Settlement permits will restore order
EDITORIAL • 16 JULY 2014 2:17PM • 0 COMMENTS
HARARE – After many years of a chaos-driven, hurried and disorganised handling of the land redistribution issue, officials in charge of the Lands and Rural Resettlement ministry seem to have come up with a plan that will restore a semblance of order.
The proposed land audit comes at an appropriate time and hopefully will make short-shrift of multiple land ownership as well as absentee ownership while landless locals hanker for land.
Almost 15 years on, after the agrarian reform, there has been total anarchy and disorder evidenced by the friction regarding who are the rightful owners of contested pieces of land.
The situation had easily assumed traits of feudalism where the survival of resettled families lay in attaching themselves to powerful land barons.
The introduction of settlement permits now ought to reverse that.
Settlement permits have the potential to clean up some flaws of the haphazard agrarian reforms, essentially offering landholders a sense of security of tenure.
These permits portend real empowerment of landowners, particularly the peasants, against administrative weaknesses emanating from autocratic chiefdom power and the lack a of genuine black land ownership deal.
Chiefs, headmen and village heads have all along been allowed to exercise vicarious authority over rural landowners, burdening subjects with ego-stroking rules and regulations regarding land tenure and ownership.
Erstwhile unwritten laws stipulate that every arable patch belongs to the chief and his henchmen, basically leaving the rural folk at the mercy of the tribal head.
This implies that rural landowners are the traditional chief’s eternal tenants expected to pander to the whims of the chief and often subjected to abuse, lest they be banished from an area.

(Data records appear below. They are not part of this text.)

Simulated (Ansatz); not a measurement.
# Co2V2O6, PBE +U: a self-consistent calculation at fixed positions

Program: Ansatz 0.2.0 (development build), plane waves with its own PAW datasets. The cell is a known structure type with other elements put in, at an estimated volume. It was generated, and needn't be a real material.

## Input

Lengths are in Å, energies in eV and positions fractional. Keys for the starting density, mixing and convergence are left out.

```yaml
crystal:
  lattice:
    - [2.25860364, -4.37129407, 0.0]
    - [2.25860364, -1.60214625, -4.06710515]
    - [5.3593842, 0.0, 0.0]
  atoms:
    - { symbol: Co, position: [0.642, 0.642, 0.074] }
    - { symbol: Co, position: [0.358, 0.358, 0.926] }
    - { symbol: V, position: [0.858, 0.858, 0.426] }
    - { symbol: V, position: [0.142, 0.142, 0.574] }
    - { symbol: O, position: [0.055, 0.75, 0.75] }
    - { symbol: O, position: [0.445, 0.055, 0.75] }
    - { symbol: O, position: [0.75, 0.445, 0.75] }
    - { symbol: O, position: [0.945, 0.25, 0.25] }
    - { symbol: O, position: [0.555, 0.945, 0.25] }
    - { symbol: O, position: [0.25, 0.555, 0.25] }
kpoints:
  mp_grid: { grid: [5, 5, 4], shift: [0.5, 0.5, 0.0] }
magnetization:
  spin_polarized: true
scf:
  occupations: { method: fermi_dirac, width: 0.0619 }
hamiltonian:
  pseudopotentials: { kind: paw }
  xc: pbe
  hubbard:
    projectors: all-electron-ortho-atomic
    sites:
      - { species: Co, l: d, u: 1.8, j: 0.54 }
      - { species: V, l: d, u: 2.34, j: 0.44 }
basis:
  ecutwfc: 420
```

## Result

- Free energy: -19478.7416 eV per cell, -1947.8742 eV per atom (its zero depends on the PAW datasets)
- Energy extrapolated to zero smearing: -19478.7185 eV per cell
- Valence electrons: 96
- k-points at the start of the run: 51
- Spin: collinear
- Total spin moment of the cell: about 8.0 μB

Among documented abuses of chiefs’ authority are the denial of freedom of association to those who refuse to pay annual “tribal levies” and the banning of community meetings which are not organised without the chief’s say so in some areas.
Basically, settlement permits emasculate and disempower the tribal chief and his henchmen accustomed to abusing age-old vicarious authority.
Rural Zimbabweans have endured inordinate years, scared of transgressing a regime of rigid, primitive and tyrannical regulations imposed by village tin-pot dictators that have often threatened them with eviction.
Quite frankly, the agrarian reform programme has been marred by bureaucrats converting a noble cause into a self-serving enterprise without regard to the economic consequences of their action.
The criteria to own land and merit a settlement permit should strictly impose on beneficiaries an obligation to utilise the land.